In their desire to get butts into seats, the front offices of today's sports teams are trying to make arena and ballpark experiences ever more exotic.
Food is a case in point.
Forget the simple hot dog with mustard (not ketchup, we're not animals), and a frosty beer. Today's cornucopia of offerings in parks across the country include bahn mi sandwiches, garden salad jars with grains, coney dog egg rolls, dill pickle stuffed hot dogs, barbecue funnel cakes -- even fried crickets.
Never one to shy away from debate, Mike Valenti and his boys on the Valenti show used a flush-o-meter -- 1 being most edible and 5 the most likely to cause an accidental catastrophe -- to rate the latest in ballpark munchies.
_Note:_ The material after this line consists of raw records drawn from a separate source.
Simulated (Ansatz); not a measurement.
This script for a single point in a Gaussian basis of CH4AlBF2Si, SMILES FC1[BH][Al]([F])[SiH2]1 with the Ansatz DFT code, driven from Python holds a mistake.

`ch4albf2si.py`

- Yankee Stadium's avocado bites earned a decent score. "I love avocado," Valenti said. It earned a 2 on the flush-o-meter based on the habanera dipping sauce, which could be deadly.
- The Twins' peanut butter and bacon sandwich on sourdough bread is "completely unnecessary," Valenti said, noting this combo was a favorite of Elvis' and we all know how he ended up. It got a 3 on the meter for its potential for bubble guts.
- Texas Rangers' fowl pole, a two-pound chicken tender with waffle fries and dipping sauce, must be an alien chicken, Valenti said, so he wanted none of it. "That thing deep fried, by the time you get it back to your seat you look like you wet yourself." Valenti gave it a four on the meter.
- Pittsburgh's corned beef, sauerkraut, Swiss cheese and Russian dressing in a waffle cone earned a five. 'This is absolutely disgusting," Valenti said, calling it a colon explosion.
- The Astros Frito pie corn dog covered in Texas chili and queso earned an automatic no."Absolutely not," Valenti said, adding it could lead to possible defecation in your seat. It garnered a five. David "Hatchet" Hull wanted to try it, which made Valenti ask if he planned to wear a diaper to the game.
- The SI cover dog, an 18-inch bratwurst with jalapeno topped with fried mac and cheese and apple cole slaw got a "hard no." Valenti said if there was a level six, that's what it would get.
- The Braves' chicken and waffle boat with chicken covered in mango jalapeno, drizzled with honey and topped with toasted pecans didn't get high marks across the board. But it did get some interest. "I'm ordering two," Hatchet said. Valenti gave it a three.
- The Diamondbacks' all-day breakfast dog earned the absolute worst rating with an 18-inch hot dog topped with hash browns, chicken gravy, hot sauce and green onion. "You won't even finish eating this before you're going to mess yourself," Valenti said. "That will lift you off the toilet seat ... If you order that, you are committed to pooping at the stadium." Flush level was five. It costs $40 and Roberto Boschian said it was so expensive because it comes with an usher who escorts you immediately to the bathroom.
- The coney dog egg roll at Comerica Park got a resounding "no." "I don't need it in egg roll form. Who the hell ever asked for a coney in an egg roll?" Valenti said. The flush-o-meter was a three.